Pointwise Conv1d slower than Linear

When I use torch.nn.Conv1d to perform pointwise convolution, it seems significantly slower than torch.nn.Linear, while I assume these two operations should have similar speed.

Update: the following code and results are updated according to what @ptrblck suggested.

import torch
import time

torch.backends.cudnn.benchmark = True


def linear(x, times=1000):
    m1 = torch.nn.Linear(512, 1024).cuda()
    m2 = torch.nn.Linear(1024, 512).cuda()
    torch.cuda.synchronize()
    start = time.time()
    for i in range(times):
        h = m1(x)
        y = m2(h)
    torch.cuda.synchronize()
    duration = (time.time() - start) / times
    return duration

def conv1d(x, times=1000):
    m1 = torch.nn.Conv1d(512, 1024, kernel_size=1, stride=1).cuda()
    m2 = torch.nn.Conv1d(1024, 512, kernel_size=1, stride=1).cuda()
    x = x.transpose(1, 2)
    torch.cuda.synchronize()
    start = time.time()
    for i in range(times):
        h = m1(x)
        y = m2(h)
    torch.cuda.synchronize()
    duration = (time.time() - start) / times
    return duration


if __name__ == '__main__':
    # Time x Batch x Channel
    x = torch.randn(50, 80, 512).cuda()
    print(f'{linear.__name__}: {linear(x):.6f}s')
    print(f'{conv1d.__name__}: {conv1d(x):.6f}s')

Ouput is:

linear: 0.001002s
conv1d: 0.001185s

I am using:

Hardware: Nvidia 1080Ti
Library: The latest pytorch built from source with Cuda8.0, cudnn6.0.
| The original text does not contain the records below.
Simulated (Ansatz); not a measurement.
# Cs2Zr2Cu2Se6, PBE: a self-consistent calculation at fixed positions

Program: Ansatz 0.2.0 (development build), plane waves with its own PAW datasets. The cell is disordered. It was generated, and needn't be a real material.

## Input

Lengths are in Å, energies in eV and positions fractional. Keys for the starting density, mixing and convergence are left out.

Could you add a synchronization before the start of the timer?
Note that even though the operations should be similar, cuDNN etc. might chose specific algorithms which might be faster or slower than the counterpart.
Also, try to use torch.backends.cudnn.benchmark = True and let the operations run a few times before timing them.

Thanks! I already rerun the experiment according to your advice, but the result still suggests that Conv1d is about 20% slower than Linear.